Data that Google submitted recently to the California Department of Motor Vehicles shows that during road tests over a 14-month period, the company’s autonomous cars had to hand over control to a human driver on 272 occasions because of potential safety issues.
In addition, a human driver had to disengage autonomous control on 69 other occasions to ensure safe operation of the vehicle, the report noted. In 13 of these instances, the vehicle would have potentially made “contact” with another object if the human driver had not assumed control of the autonomous vehicle, Google said.
Although those numbers might seem substantial, the data in the report covers a 14-month period between September 2014 and November 2015 during which Google tested its self-driving cars in autonomous mode for more than 1.3 million miles. Close to 425,000 of those miles were on public roads in California.
Google classifies autonomous vehicle disengagements into two categories. The first is what the company called “immediate manual control” disengagements, when the software detects a failure or potential failure in the autonomous technology, like a broken wire, a communication glitch or sensor reading anomaly. In these instances, the car automatically turns control over to the human driver.

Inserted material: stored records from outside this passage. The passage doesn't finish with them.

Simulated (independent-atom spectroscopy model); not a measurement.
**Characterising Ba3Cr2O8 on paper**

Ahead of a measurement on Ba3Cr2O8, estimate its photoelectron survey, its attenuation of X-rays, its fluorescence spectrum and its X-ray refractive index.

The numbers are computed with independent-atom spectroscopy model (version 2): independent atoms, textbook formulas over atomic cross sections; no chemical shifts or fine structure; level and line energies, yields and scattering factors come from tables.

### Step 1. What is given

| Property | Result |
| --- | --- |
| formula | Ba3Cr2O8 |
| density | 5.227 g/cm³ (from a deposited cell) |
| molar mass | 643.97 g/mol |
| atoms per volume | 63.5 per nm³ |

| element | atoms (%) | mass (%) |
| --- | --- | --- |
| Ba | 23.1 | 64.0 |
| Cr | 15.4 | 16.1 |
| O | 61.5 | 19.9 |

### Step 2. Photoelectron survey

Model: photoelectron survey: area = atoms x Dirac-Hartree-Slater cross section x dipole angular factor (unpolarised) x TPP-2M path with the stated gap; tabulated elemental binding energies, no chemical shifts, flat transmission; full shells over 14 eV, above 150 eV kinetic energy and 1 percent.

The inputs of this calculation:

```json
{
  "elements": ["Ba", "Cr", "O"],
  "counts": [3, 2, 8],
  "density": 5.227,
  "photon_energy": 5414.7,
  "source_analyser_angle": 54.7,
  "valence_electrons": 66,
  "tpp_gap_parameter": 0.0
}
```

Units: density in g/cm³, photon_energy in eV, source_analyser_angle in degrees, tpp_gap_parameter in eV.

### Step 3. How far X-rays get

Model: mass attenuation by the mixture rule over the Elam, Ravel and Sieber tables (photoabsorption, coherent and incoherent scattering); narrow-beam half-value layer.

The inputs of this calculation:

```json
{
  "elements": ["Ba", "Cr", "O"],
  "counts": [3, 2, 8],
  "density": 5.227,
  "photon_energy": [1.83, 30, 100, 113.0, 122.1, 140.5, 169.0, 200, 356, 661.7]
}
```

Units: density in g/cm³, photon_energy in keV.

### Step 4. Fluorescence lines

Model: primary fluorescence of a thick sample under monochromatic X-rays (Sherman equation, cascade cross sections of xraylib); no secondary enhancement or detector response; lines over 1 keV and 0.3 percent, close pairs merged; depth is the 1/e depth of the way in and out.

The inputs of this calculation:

The second category of disengagement in Google’s book is when the driver proactively takes manual control of the vehicle because of doubts over its ability to safely navigate a particular situation in autonomous mode.
According to Google, disengagement rates on its autonomous vehicles dropped sharply as the tests progressed. The number of immediate manual control disengagements, for instance, dropped from 785 miles per disengagement in the fourth quarter of 2014 to 5,318 miles per disengagement last November.
Google, like other companies that want to test autonomous vehicles in California, is required to provide an annual “disengagement report” to the government detailing the number of times its vehicles had to disengage or be disengaged from autonomous mode for safety reasons.
In addition to Google, six other manufactures were required to submit similar reports by Jan. 1, 2016. They include Mercedes Benz, Tesla Motors, Bosch, Nissan and Volkswagen/Audi. Four other manufacturers—Honda, Ford, BMW and Cruise Automation—were authorized to test autonomous vehicles in the state last year, and their disengagement reports will be due next January.
Google’s autonomous vehicle safety record tends to draw more attention than that of others by virtue of the fact that the company is one of the most active in this space. But a comparison of Google’s numbers with that of the others suggests that Google’s autonomous vehicles may have performed relatively better than some of the others, especially when the total number of miles driven is taken into account.
Mercedes Benz, for instance, reported a total of 496 manual disengagements and 471 automatic disengagements on just one of the vehicles it tested over a distance of about 1,300 miles in autonomous mode. Another vehicle it tested experienced a total of 67 disengagements in 400 miles of testing.
Nissan similarly reported a total of 106 disengagements involving four cars that were tested in autonomous mode for a total of about 1,485 miles.
Meanwhile, Tesla claimed that its vehicles did not have to disengage from autonomous mode a single time after it began testing autonomous vehicle technology, but it did not offer any details on how many vehicles were tested or for how many miles.